It’s 2022. Ideally, this should have been a year in which any debate about women in Hinduism should have been settled. However, it’s still alive thanks to intellectuals’ insistence on not looking beyond the surface of lies about Dharma. The true essence of women empowerment is actually engrained in Sanatan practices and texts.
From the time memorial, the Sanatan civilisation has shown immense care in treating both men and women as an equal and inherent part of human life. Our culture has been non-discriminatory when it comes to giving women their due place in society.
Brahman does not have any gender
In Sanatan Dharma, Brahman is the name given to ultimate reality. Achieving the state of Brahman has been considered to be the highest virtue. One of the most intriguing features of the concept of Brahman is that this concept is genderless.
Brahman is the ultimate source of all Bhagwans and Bhagwatis. The many facets of Brahmanic reality are manifested in both Bhagwan and Bhagwatis. One key point is that Brahman is ‘all things’ and ‘one.’ That means, the ultimate Brahmanic state is left open for both masculine and feminine to achieve.
Birth of female Child – A well-celebrated event
Sanatan Civilisation has a long history of celebrating the upcoming of the feminine in physical manifestation.
Brihadaranyaka Upanishad, a key principle Upanishad prescribes how someone should live his life if he wants a daughter.
In the verse 6.4.17, Upanishad says-“ And if a man wishes that a learned daughter should be born to him, and that she should live to her full age, then after having prepared boiled rice with sesamum and butter, they should both eat, being fit to have offspring.”
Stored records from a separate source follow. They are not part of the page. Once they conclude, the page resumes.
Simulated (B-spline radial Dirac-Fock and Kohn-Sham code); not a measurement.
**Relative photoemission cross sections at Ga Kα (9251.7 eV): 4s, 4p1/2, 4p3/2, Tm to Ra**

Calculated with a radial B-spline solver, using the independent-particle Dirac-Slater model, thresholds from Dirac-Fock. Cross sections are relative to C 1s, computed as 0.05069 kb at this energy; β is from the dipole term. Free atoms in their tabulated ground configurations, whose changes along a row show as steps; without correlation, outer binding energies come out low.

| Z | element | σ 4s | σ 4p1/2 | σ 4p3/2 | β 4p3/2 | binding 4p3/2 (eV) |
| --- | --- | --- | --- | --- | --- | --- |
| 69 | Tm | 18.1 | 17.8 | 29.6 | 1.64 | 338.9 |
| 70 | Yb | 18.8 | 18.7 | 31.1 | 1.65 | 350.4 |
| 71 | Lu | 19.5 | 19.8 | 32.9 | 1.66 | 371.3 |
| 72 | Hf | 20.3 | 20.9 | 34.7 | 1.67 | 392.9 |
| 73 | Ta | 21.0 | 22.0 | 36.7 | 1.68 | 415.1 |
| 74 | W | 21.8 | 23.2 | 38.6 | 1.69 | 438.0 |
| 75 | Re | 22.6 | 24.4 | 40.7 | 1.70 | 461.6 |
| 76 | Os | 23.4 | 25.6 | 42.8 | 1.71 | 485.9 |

Raja Janak, father of Mata Sita is one of the most prominent persons known for his adulation for her daughters. Similarly, Himavan, father of Mata Parvati is another such example. Devyani’s father Guru Shukracharya, Savitri’s father Ashwapati, Kaikeyi’s father Ashwapati, Shakuntala’s father Kanva are some of the most famous proud fathers of their daughters.
Full dignity to adolescent women
Women in Sanatan enjoy full freedom throughout their life. They used to study scriptures, literature on war and were provided with full military training.
Vishpala, mentioned in Rigveda is a well-known warrior. She is known for fighting with one natural and one artificial leg. Similarly, Kaikeyi, one of the mothers of four celebrated brothers in Ramayana fought shoulder to shoulder with Raja Dashrath, her husband. Several other such traditions are there. Recent history has witnessed warrior queens like Rani Laxmibai and Ahilyabai Holkar as prominent ones.
In terms of scholarship, Indian history is filled with women polymaths. Gargi, Ahalya, Maitreyi, Lopamudra are some of these names. Queen Chudala and Princess Hemalekha are particularly known for taking their families towards the path of enlightenment.
Celebration of Menstruation
If you delve deep into our rich cultural history and related texts, it won’t take much for you to find that menstruation has been a worshipping event in India.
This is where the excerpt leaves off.